Sparky Travels

December 6, 2009


Filed under: Uncategorized — Tags: — admin @ 10:43 am

I arrived an hour late into Shanghai Train Station at 11:30am. I took the underground to the hostel which is situated on the outskirts of the city but right by a tube station. After some food and a recovery sleep I made my way into town to get a feel for the city. The area I found myself in turned out to be the expensive area of the French Concession and struggled to find somewhere to get food for less than £10. I managed to locate a bakery and with a bag full of savoury goodies ( some containing real cheese!) I strolled on. Due to the time all of the sights were closing for the day so I had no choice but to head back to the hostel. A few beers later it was time for bed, anticipating an early start and busy day of sightseeing tomorrow.

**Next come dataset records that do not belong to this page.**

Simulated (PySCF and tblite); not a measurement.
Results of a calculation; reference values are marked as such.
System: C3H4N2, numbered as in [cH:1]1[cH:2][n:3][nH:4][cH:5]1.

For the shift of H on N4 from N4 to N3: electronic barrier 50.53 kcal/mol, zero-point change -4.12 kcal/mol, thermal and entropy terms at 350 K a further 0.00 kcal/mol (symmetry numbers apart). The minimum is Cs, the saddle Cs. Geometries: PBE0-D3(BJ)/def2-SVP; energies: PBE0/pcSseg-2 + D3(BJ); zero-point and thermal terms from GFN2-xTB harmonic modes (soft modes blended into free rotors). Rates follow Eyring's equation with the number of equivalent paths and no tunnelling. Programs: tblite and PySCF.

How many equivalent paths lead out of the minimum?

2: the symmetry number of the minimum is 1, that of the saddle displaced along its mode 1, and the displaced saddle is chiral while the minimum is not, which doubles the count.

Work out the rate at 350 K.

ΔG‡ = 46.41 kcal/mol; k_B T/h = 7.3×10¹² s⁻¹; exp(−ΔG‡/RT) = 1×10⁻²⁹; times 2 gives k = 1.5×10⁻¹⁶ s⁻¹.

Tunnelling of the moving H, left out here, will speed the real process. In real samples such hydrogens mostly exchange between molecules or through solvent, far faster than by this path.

I woke up on the 5th and grabbed some free breakfast in the hostel cafe. The hostel is one of the most modern and professional I’ve stayed in. It resembles a Travelodge but with warm and welcoming common areas and stylish shared bathrooms. It is 60Y a night (£6) but that’s not too bad for Shanghai and the free breakfast makes it better value than otherwise.

After breakfast I got the underground into town and began my sightseeing. First up was Shanghai Art Museum. Situated in a pretty old building near People’s Square it contained a surprisingly good collections of paintings. I can add some examples because everyone else was taking photos so I joined in. The highlights were the work of Liu Yi, a lecturer at a university in Shanghai. His work was almost photo-realistic with exquisite lighting and a dreamlike quality to them.

The paintings of Nancy Woo Chu on the other hand were abstract with a beautiful vividness of colour and texture.

Still in an arty mood, I popped next door to the Shanghai Grand Theatre Gallery which had some mediocre work by a Chinese guy living in Denmark. It was more of a showroom/business than a museum but it was free.

The next stop was the Shanghai Museum, a much lauded place right in the centre of People’s Square. I deftly avoided the girls trying to invite me to a teahouse (where I’d have received an outrageous bill and no choice but to pay, every hostel has a warning about these scams) and headed through the airport-like security at the entrance. I’m very used to the over the top security now since it is at every attraction, train station and underground station. The museum was pretty underwhelming since I’d seen its likes before in Xi’an and Beijing: jade,caligraphy, bronze, stone Buddhas etc. The porcelain exhibition was the one bright spot and really showed why we still know porcelain as ‘china’.
I managed to make it to the sight of the first national congress of the CCP (Chinese Communist Party) and had fun reading the propaganda about their formation. True to form, security started ‘ushering’ everyone out while we were halfway through due to it closing in half an hour and pictures were forbidden in the room where the congress was actually held. Across the road was the postal museum. I’d read that this was an excellent place to visit and housed in a grand building. I was disappointed until I realised that this was the ‘Postal’ museum and not the ‘Post’ museum which is a different place entirely. This one is just a post office with a few exhibits and a brief history of post in China. I did manage to buy some stamps though.
Back at the hostel I rested my now weary legs and watched the Man utd v West Ham game.

I got up late on the 6th and went to Shanghai South Train Station to catch the next available train to Hangzhou. The next train available was the luxury ‘D’ class coach which was pretty swanky and only took an hour and a half. It only stopped at Hangzhou East station rather than the station in the city centre but it beat waiting 3 hours for another train.